An interview with Kris Krouse, executive director of Shirley Heinze Land Trust
Conducted by Samuel Love, 19 April 2013 at Meadowbrook Nature Preserve, Valparaiso, Indiana
“Ivanhoe South is one of our real treasures at Shirley Heinze Land Trust, largely because of the way we acquired the properties. It is unique also from an ecological perspective, it’s extremely biodiverse and has some global significance as a dune and swale habitat. We had several volunteers that started picking up the property at tax sales in the early 1980s. So it’s actually one of the first project areas Shirley Heinze set out to protect.
In 1984 we had the first acquisition, a small lot. And when I say small lot think in terms of a subdivision that platted for development and a parcel that is sold for a house to be built on. That’s exactly what occurred here. It was platted and subdivided. Lots were sold to individuals but it never ended up getting to the stage of having roads put in or houses built on the parcels. So you have this swath of vacant land right in the middle of a city, a very urbanized place with industry nearby, four-lanes roads, and subdivisions.

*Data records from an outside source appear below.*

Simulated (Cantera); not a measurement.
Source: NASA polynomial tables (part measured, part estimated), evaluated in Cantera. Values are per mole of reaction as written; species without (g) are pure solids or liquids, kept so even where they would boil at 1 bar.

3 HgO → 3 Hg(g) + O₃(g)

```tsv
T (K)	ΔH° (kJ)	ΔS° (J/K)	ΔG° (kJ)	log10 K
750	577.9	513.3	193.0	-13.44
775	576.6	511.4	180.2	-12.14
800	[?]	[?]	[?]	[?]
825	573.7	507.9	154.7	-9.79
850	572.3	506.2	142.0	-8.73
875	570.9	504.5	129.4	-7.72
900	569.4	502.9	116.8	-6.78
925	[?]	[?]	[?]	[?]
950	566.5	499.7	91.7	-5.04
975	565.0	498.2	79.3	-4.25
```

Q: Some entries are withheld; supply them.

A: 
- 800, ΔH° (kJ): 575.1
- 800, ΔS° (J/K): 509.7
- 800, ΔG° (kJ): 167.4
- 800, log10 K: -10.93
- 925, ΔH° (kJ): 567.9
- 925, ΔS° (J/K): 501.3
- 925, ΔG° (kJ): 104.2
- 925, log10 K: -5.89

This is in essence is a puzzle of 300+ parcels that we picked up at tax sales, one by one. In some cases we had funding, in other cases we didn’t, and now we have almost an entirely contiguous 30 acre swath in this area that we’ve protected with the exception of two lots that we’re focused on acquiring. Once they’re acquired we’ll be able to combine almost 30 acres. We were able to work with the City of Gary to vacate the undeveloped streets and alleyways within that platted subdivision., it’s something we worked on for about 10 years where we would approach the city. And I think it’s a reflection of the city’s interest and appreciation of what we’re trying to do.
We still have a challenge in that municipalities apply stormwater management fees to properties. We’re working with the city to come up with an amenable solution to many, many stormwater fees. Actually a pretty substantial amount of money. We’re hopeful that will get addressed soon. But that’s one of the things we’re working on the city with.
We are fortunate to have received funding from The Legacy Foundation and many individual donors to go in an remove tires and shingles and literally dumpsters full of trash and debris that has ended up on this preserve over many, many years. It’s one of the things you inevitably see. Land that is vacant isn’t necessarily managed so you deal with dumping issues and people don’t necessarily appreciate it if they don’t exactly know what the use is. So over the years we have installed a parking lot and put in a trail. There’s signage on the preserve so the residents in the area see it as a resource and we have also set out to conduct community hikes there, to get residents and Northwest Indiana as a whole invested and interested in this project area and our other project areas.”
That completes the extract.